In previous courseware implementation grants, the Gates Foundation worked to increase demand for these products by directly funding implementation at higher education institutions. With the Next Generation Courseware Challenge (NGCC) program, by contrast, the foundation turned its attention to the supply side: the courseware providers themselves.
Given that this grant was awarded to early-stage education technology startups in order to improve their products and scale their usage, the Gates Foundation wanted to provide each grantee the support necessary to ensure their success. Over the course of the program, three technical assistance (TA) providers worked with the grantees collectively and individually to provide insights on the courseware market, develop marketing plans, gather user experience feedback, and facilitate conversation and collaboration among the grantees. Through this grant program, the foundation learned important lessons about providing support to entrepreneurs and early stage startups.
Consider closely the stage of development and capabilities of partner organizations. All companies have capacity limits. Startups, which have smaller teams, tend to experience these constraints much more strongly than larger, more established firms. Considering the ambitious scaling goals of the NGCC program, marketing and sales were among the most critical areas to support in order for the grantees to succeed with their scaling targets. As the grant developed, the grantees realized they were not sufficiently staffed to make significant progress on these goals. As an example, while one TA provider was available to help grantees formulate high-level marketing plans, grantees often had little bandwidth for actually implementing these plans. To ensure grantees are able to benefit from the insight provided by TA partners, it is important to provide the additional capacity support necessary to put plans into action.
Be clear about the objectives and benefits of technical assistance resources. Given the rapid pace of the grant term and the small size of the project teams, it was critical to make every interaction with TA support as meaningful and useful as possible. Unfortunately, there were times when grantees were not not clear on the expectations associated with the TA support received. For example, some grantees found the market landscape analysis interesting, but were unclear on how to make use of the information provided to them. Likewise, the program’s efforts to develop a strategy for collective marketing– intended to help develop common definitions and goals to nurture and mature the entire courseware market– left some grantees wondering how they might apply what they learned to their own marketing efforts. Clear objectives for TA providers’ interactions with grantees and explicit discussion of next steps can help to make sure that grantees get the most value out of the support and advice they receive.

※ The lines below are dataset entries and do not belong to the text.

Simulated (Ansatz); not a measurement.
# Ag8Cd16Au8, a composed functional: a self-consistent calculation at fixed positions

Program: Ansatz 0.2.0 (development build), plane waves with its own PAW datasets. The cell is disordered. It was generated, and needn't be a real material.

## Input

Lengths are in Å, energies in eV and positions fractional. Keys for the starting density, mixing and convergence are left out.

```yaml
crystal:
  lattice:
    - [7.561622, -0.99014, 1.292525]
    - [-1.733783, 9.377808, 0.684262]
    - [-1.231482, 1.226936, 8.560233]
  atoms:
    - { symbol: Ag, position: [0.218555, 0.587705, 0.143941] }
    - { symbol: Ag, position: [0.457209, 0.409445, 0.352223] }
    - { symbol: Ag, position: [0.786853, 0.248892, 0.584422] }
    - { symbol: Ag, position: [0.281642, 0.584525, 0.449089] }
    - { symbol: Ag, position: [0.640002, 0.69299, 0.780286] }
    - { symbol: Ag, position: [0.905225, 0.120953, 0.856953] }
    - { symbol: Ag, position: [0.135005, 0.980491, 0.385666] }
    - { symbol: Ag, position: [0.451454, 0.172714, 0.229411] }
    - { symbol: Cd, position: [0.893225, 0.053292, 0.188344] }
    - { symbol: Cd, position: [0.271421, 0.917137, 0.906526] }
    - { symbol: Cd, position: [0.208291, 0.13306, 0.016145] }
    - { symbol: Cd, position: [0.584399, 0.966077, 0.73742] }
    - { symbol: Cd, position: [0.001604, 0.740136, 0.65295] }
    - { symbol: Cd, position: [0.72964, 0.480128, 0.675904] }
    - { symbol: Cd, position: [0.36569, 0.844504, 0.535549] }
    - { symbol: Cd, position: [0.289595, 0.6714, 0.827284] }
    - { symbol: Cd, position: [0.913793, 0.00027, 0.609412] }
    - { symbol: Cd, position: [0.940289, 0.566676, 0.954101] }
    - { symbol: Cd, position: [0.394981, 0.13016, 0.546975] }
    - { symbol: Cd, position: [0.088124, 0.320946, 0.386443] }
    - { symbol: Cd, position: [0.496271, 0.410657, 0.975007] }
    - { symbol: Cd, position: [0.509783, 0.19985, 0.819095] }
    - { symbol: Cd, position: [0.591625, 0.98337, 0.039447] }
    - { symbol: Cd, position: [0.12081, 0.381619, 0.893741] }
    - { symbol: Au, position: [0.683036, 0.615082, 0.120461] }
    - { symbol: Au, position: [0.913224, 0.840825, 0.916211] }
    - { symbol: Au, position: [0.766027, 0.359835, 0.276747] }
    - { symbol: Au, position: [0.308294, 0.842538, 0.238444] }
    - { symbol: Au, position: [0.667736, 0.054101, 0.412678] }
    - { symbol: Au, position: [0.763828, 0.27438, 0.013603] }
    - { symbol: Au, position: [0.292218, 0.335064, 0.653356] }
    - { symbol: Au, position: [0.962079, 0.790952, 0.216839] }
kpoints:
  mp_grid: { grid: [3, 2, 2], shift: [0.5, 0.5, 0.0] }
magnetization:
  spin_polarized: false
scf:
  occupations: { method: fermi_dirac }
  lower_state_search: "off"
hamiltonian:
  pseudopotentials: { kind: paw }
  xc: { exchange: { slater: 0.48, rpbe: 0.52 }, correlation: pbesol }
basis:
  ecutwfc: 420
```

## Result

Give providers direct exposure to their audience. In product development, there is no substitute for hearing directly from potential customers. Funders can play a critical role in creating environments that bring grantees together with administrators, faculty, and students from institutions of higher education that represent the demographic of the students the program seeks to help. This can help the grantees get to know their audience and users from the start of the grant. NGCC grantees found it most helpful when the foundation or TA partners could provide more direct introductions to stakeholders at institutions to ease some of the stress around product marketing in this nascent sector. These connections can help familiarize these companies with the US higher education landscape, especially at the beginning of the grant period as grantees.
Leverage the group for knowledge sharing. The NGCC cohort benefited from the in-person learning opportunities, provided through bi-annual convenings. These gatherings helped solidify and build collective knowledge and instilled a sense of camaraderie and trust amongst the grantees. These events also enabled grantees to learn from external experts that were previously successful in the education technology market and gave them an opportunity to also reflect and problem solve together. To further extend this value, funders can create strong learning opportunities for grantees to share the evolution of their products and discuss similar challenges from a technical and market perspective. Early in the initiative there were concerns among the grantees over intellectual property and sharing of information. Many of the grantees saw one another as direct competitors. This was alleviated by the development of greater trust and a realization that there was a much larger opportunity in the broader market, well beyond the niche toe-holds that each of the grantees managed. Ultimately, some of the grantees were also able to connect on their own, providing additional opportunities to collaborate and learn together, faster.
Although technical assistance can take many forms, the principles of technical assistance activities that best support grantees are collaborative and targeted. A systemic approach to providing technical assistance to a cohort of grantees can provide the support necessary to achieve the goals set out for them.